Note: Directors to take active steps as would be expected of any executive director in exercising their fiduciary duty
In terms of 3.84(k) of the JSE Listing Requirements, the CEO and the FD responsibility statement must be made by them after due, careful and proper consideration of same as follows:
(i) “The directors, whose names are stated below, hereby confirm that – (a) the annual financial statements set out on pages […] to […], fairly present in all material respects the financial position, financial performance and cash flows of the issuer in terms of IFRS; (b) no facts have been omitted or untrue statements made that would make the annual financial statements false or misleading; (c) internal financial controls have been put in place to ensure that material information relating to the issuer and its consolidated subsidiaries have been provided to effectively prepare the financial statements of the issuer; and (d) the internal financial controls are adequate and effective and can be relied upon in compiling the annual financial statements, having fulfilled our role and function within the combined assurance model pursuant to principle 15 of the King Code. Where we are not satisfied, we have disclosed to the audit committee the auditors the deficiencies in design and operational effectiveness of the internal financial controls and any fraud that involves directors, and have taken the necessary remedial action”.

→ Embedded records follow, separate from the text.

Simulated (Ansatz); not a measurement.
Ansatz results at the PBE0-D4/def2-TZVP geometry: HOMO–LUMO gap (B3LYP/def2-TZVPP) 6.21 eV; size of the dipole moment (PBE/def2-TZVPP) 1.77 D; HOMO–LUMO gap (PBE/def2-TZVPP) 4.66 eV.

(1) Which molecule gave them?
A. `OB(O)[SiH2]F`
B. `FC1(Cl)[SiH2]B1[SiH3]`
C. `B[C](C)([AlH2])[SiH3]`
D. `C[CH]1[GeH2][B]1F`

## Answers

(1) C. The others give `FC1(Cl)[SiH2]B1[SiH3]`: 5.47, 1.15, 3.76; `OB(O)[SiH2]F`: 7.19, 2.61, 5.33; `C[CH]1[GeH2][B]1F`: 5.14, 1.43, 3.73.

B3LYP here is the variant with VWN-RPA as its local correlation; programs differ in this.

Above statements should be signed by the CEO and the FD
To ensure that the requirements of 3.84(k) is adhered to, the following should be considered:
Calculate materiality for reporting purposes – Materiality in paragraph (a) must be interpreted in the context of IFRS. The term ‘material’ should also be considered not only in the context of financial reporting but also financial and business risks to the extent that it could affect financial reporting.
Review adequacy of the control environment and policies over financial reporting controls (specific to your entity’s needs).
Identify the business processes and controls that could affect your reporting environment (specific to your entity’s needs).
Perform a risk assessment on these processes and determine what can go wrong from a financial reporting perspective.
Design and implement key controls to address the risks identified (taking into account possible limitations within key controls), as well the responsible parties to initiate and review.
Design a combined assurance programme to test the design and effectiveness of financial reporting controls.
Implement monitoring process to confirm that the control procedures have been implemented, and to identify and report deficiencies.
Implement a plan for control remediation (proactive steps)
Track the deficiencies with remediation based on materiality and risk assessment and report deficiencies to audit committee and external auditors.
The CEO and the FD must make a positive statement, under their names and signatures, in the annual report, that these obligations have been met.